GLM 4.6 is Z.ai's coding-focused model released September 30, 2025, with enhanced performance on both benchmarks and real-world programming tasks. It features an expanded context window of 204.8K tokens for handling large codebases and complex agent workflows.

ReasoningTool UseImplicit Caching
index.ts
import { streamText } from 'ai'
const result = streamText({
model: 'zai/glm-4.6',
prompt: 'Why is the sky blue?'
})

Playground

Try out GLM 4.6 by Z.ai. Usage is billed to your team at API rates. Free users (those who haven't made a payment) get $5 of credits every 30 days.

Providers

Route requests across multiple providers. Copy a provider slug to set your preference. Visit the docs for more info. Using a provider means you agree to their terms, listed under Legal.

Provider
Context
Latency
Throughput
Input
Output
Cache
Web Search
Per Query
Capabilities
ZDR
No Training
Release Date
Z.ai
Legal:Terms
Privacy
200K
7.4s
105tps
$0.60/M$2.20/M
Read:$0.11/M
Write:
09/30/2025
DeepInfra
Legal:Terms
Privacy
203K
0.4s
28tps
$0.45/M$1.90/M
Read:$0.11/M
Write:
09/30/2025
Baseten
Legal:Terms
Privacy
200K
$0.60/M$2.20/M
09/30/2025
Novita AI
Legal:Terms
Privacy
205K
2.0s
74tps
$0.60/M$2.20/M
Read:$0.11/M
Write:
09/30/2025
Throughput

P50 throughput on live AI Gateway traffic, in tokens per second (TPS). Visit the docs for more info.

Latency

P50 time to first token (TTFT) on live AI Gateway traffic, in milliseconds. View the docs for more info.

Uptime

Direct request success rate on AI Gateway and per-provider. Visit the docs for more info.

More models by Z.ai

Model
Context
Latency
Throughput
Input
Output
Cache
Web Search
Per Query
Capabilities
Providers
ZDR
No Training
Release Date
205K
1.3s
46tps
$1.40/M$4.40/M
Read:$0.26/M
Write:
deepinfra logo
fireworks logo
novita logo
+1
04/07/2026
200K
1.1s
47tps
$1.20/M$4.00/M
Read:$0.24/M
Write:
zai logo
04/01/2026
203K
1.0s
20tps
$1.20/M$4.00/M
Read:$0.24/M
Write:
zai logo
03/15/2026
203K
0.4s
61tps
$0.80/M$2.56/M
Read:$0.16/M
Write:
bedrock logo
deepinfra logo
fireworks logo
+3
02/12/2026
205K
0.1s
665tps
$2.25/M$2.75/M
Read:$2.25/M
Write:
bedrock logo
cerebras logo
deepinfra logo
+2
12/22/2025
200K
0.1s
$0.07/M$0.40/M
Read:$0.01/M
Write:
bedrock logo
zai logo

About GLM 4.6

GLM 4.6 was released September 30, 2025 as Z.ai's dedicated coding model. It builds on the GLM-4.5 foundation with targeted improvements for software engineering workflows, benchmark performance, and real-world programming tasks.
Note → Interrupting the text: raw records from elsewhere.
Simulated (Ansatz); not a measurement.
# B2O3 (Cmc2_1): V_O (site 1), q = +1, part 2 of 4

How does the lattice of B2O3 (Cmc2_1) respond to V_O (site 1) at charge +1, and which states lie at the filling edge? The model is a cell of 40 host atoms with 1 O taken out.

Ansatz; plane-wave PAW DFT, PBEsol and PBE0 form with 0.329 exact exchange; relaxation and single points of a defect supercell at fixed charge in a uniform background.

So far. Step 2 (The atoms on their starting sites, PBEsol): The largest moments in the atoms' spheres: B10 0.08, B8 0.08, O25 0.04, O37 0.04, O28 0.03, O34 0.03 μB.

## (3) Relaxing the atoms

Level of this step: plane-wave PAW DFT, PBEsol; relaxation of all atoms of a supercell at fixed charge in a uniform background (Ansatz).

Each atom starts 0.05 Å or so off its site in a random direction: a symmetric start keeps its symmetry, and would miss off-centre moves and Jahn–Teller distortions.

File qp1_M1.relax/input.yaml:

The key architectural change is an expanded context window of 204.8K tokens. You can process entire codebases, long specification documents, and multi-file analysis in a single request. This benefits code generation tasks that require understanding cross-file relationships, and agentic coding workflows that maintain state across extended interactions.

GLM 4.6 shows enhanced performance on both public benchmarks and real-world programming tasks. Benchmark scores predict capability, but real-world coding involves ambiguous requirements, legacy code patterns, and iterative refinement. GLM 4.6 targets both dimensions.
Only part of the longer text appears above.